As for regional house price changes, Wales is still showing the strongest growth in the UK, with annual house price inflation of +14.8%, down from +15.8% in the previous month. The average house price in Wales is now standing at £224,490.
The West Midlands has overtaken the South West to show the strongest rate of annual growth in England, with prices rising by +13.3% over the last year, down marginally from +13.5% in August. The average property price in the West Midlands is now £255,822.
London is the most expensive location
London is still showing the slowest rate of annual growth among the UK nations and regions, with house prices rising by +8.1% over the last year. A typical London property costs £553,849, making the capital the most expensive location in the country.

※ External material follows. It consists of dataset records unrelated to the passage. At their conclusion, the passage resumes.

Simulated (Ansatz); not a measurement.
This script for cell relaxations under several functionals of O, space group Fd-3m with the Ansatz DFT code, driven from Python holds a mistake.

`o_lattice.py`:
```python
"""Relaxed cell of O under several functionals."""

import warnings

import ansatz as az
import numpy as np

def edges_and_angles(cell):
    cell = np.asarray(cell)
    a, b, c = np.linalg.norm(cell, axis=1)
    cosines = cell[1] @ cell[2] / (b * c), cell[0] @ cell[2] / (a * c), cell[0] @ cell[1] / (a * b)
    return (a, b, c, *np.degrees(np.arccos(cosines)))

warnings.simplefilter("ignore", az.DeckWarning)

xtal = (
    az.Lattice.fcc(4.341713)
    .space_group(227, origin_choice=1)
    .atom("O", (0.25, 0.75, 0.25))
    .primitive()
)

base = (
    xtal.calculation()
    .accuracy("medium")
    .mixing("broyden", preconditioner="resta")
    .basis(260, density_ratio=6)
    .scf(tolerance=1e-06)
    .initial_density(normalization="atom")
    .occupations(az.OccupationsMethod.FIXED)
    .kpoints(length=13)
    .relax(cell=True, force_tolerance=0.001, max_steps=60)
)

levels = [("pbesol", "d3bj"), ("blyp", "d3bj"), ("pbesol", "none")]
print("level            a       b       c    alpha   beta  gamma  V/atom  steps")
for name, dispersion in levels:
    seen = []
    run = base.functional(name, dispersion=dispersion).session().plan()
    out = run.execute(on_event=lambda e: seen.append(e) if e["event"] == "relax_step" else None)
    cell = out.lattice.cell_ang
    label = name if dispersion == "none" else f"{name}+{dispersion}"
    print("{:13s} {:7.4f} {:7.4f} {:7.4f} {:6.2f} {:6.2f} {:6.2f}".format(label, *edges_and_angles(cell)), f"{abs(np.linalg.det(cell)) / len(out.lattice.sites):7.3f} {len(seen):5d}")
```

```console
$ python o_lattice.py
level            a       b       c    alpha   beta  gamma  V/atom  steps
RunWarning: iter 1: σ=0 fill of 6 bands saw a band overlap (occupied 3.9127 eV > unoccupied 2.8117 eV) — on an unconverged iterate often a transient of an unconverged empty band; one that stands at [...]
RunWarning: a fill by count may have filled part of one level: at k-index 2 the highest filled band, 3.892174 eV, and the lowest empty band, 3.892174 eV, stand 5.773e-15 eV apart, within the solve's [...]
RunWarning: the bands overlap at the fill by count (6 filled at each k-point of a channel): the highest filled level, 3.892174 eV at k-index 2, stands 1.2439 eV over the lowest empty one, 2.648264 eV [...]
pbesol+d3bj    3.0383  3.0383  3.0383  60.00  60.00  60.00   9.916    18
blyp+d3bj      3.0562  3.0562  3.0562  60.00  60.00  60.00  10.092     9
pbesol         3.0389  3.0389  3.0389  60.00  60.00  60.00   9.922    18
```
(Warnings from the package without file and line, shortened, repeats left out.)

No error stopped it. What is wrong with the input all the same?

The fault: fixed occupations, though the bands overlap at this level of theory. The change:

Following the Chancellor’s unveiling of his mini budget on 23 September and the recent increase in interest rates, property prices, in general, are likely to fall, and some vendors are choosing not to sell and stay put for the time being. In these uncertain times, some people will naturally prefer to wait and see what happens with the market in the coming months. We will keep you informed of any key changes or developments in the property market.
A story published on the BBC News website on 13 October says that the Bank of England predicts the number of people struggling to pay mortgages would rise next year.
The BBC has also reported that Prime Minister Liz Truss is under pressure to re-consider the mini budget in order to ‘restore stability’.